The WSJ--Wisconsin State Journal--has a nice article on Madison cafés, specifically the nine cafés in the area between Library Mall (the campus end of State Street) and the state capitol building (the other end of State Street). Well, really just the seven that aren't Starbucks, because Starbucks has a policy against media interviews not pursued through the proper corporate channels. That provided a convenient excuse to the WSJ to leave them out, which they probably wanted to do anyway.
The reviews of the seven cafés betray a Madison sensibility: they tell you whether the coffee is "fair trade," but not how it tastes. Well, they just didn't do a taste test, so do that yourself. They tell you who goes there ("sketchy intellectuals," striking TAs, Ani DiFranco, theater crowds, government workers, Farmers' Market shoppers) and even who sits where (graduate students in back, undergrads in front). And they tell you about the music (e.g., at Michaelangelo's they let the staff bring in the music, so you're hearing whatever someone who happens to be working there at the time happens to like). You can also see what food there is and whether there's WiFi (there is, at all but two).

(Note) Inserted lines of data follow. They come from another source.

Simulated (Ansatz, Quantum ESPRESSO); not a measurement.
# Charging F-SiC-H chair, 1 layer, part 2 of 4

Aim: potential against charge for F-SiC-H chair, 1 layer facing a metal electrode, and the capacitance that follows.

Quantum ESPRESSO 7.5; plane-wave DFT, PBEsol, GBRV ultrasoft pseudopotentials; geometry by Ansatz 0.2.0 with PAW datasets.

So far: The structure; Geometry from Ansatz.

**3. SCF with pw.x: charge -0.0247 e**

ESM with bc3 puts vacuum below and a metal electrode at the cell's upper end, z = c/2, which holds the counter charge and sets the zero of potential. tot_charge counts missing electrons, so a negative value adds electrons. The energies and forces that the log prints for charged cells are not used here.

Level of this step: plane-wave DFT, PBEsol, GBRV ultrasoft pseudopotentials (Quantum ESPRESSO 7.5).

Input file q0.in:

Did they really need Starbucks' permission to report this information? I think they just wanted to make Starbucks look like unfriendly corporate clods. The suggestion, as usual, is that you shouldn't go there because they aren't locally owned. I think Starbucks should be compared on the quality of the place (music, seating, other customers) and the drinks and food. Not doing so gives the impression it is actually better than the locally owned places, when in fact it isn't.